(B.) The only plane in use until recent years had a wooden stock, and the iron was adjusted by blows with a hammer; this form of plane has changed very little since the first types were invented, as planes of ancient times have been found which in all essentials are practically the same as those in use to-day.
(C.) Our modern planes are more easily adjusted and more convenient to use, though they will do no better work than the wooden planes of our forefathers, which are still preferred by many of the best workmen. The face of an iron plane holds its shape permanently, while it is necessary that the wooden plane should be jointed occasionally.
Fig. 47.—Result of Using Plane
with Improperly Adjusted Cap Iron.
(D.) There are planes for every conceivable purpose, all constructed upon the same general principle as the common bench plane which we shall discuss later. These planes are adjusted by screws and levers, which are very simple, and any one understanding them may easily comprehend the more intricate molding or universal planes.
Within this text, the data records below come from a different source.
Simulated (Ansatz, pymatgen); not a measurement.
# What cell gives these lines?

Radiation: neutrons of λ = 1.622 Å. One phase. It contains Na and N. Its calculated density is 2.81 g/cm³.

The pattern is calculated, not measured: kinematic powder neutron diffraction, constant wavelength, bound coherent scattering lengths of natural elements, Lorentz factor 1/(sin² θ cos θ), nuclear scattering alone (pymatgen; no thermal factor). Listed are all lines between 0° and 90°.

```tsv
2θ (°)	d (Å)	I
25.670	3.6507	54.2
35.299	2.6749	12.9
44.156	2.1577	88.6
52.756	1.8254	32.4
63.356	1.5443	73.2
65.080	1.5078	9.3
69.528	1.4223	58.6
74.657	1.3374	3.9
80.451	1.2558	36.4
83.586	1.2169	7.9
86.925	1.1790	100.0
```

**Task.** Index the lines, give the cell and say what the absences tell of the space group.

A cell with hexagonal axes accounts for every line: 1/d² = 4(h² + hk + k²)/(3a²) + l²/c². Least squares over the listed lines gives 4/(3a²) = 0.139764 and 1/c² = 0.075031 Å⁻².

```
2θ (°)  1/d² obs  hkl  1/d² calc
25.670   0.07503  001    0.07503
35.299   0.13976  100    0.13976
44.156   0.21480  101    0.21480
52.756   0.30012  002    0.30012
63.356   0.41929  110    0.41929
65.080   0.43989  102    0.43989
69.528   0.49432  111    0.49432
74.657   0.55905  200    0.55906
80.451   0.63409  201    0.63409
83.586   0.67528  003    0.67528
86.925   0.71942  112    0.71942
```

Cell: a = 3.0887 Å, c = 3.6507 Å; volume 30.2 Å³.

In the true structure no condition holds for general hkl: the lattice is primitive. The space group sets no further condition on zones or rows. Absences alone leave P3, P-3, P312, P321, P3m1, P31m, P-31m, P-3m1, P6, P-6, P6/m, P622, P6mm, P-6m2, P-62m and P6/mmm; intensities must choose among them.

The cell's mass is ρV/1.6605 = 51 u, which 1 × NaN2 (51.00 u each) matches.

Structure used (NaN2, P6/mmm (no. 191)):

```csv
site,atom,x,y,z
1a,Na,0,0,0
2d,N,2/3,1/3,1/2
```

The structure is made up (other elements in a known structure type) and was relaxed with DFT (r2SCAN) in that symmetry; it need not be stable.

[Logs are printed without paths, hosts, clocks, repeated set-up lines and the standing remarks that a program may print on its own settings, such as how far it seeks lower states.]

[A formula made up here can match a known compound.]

The adjustment of the modern plane may be understood by a careful study of Fig. 46 and by comparing it with the plane itself. The “cutter,” “iron,” or “bit” (1) and the “cap iron” (2) are the essentials of the tool, and it is upon their condition and adjustment that the efficiency of the plane depends. If the cap iron is set too far from the edge of the iron, and if the cut is made against the grain, the shaving will not break before it leads the iron into the wood, as shown in Fig. 47. If the cap iron is set somewhat less than ¹⁄₁₆” from the edge of the cutter, according to the wood being planed, it will break the shaving nearly as soon as it is cut, as in Fig. 48, and will result in a smooth, clean surface. The closer the cap iron is set to the edge, the smoother the iron will cut, as the breaks in the shaving are thereby made shorter.
Fig. 48.—Result of Using
Plane with Cap Iron Adjusted Properly.
It will be seen that the closer the bottom of the cap iron (2) is set to the edge of the cutter (1), the shorter the breaks will be, as in Fig. 48, and the more smoothly the plane will cut. The plane “iron screw” (3) holds the edge of the cutter (1) and the bottom of the cap iron (2) in their desired relation. The “cap lever” (4) being pressed against the under side of the head of the “cap screw” (5), by the “cam” (4a), holds the iron in its place, and presses the cap iron (2) firmly against the top of the cutter (1). Unless the cap iron fits the face of the cutter perfectly, the plane will not work satisfactorily. The “frog” (6) carries all the adjusting mechanism of the plane, and may be moved backward or forward to reduce or enlarge the “mouth” (6a), which should be no larger than is necessary to allow the shavings to pass freely. The frog rarely will require readjusting after it has been properly located.
The “Y lever” (7) forces the plane irons (1 and 2) in or out simultaneously, which governs the projection, or “set,” of the edge of the cutter (1) beyond the face, or “sole” (b) of the “plane stock,” and thus the thickness of the shaving which the plane will cut. The “adjusting nut” (8) moves freely upon the “screw” (8a) and operates the Y lever (7). The “lateral adjustment” (9) is for the purpose of forcing the iron to cut in the exact center of the width of the face (b) of the plane. The two “frog screws” (10) hold the frog rigidly in the position which will make the throat (6a) of the desired size.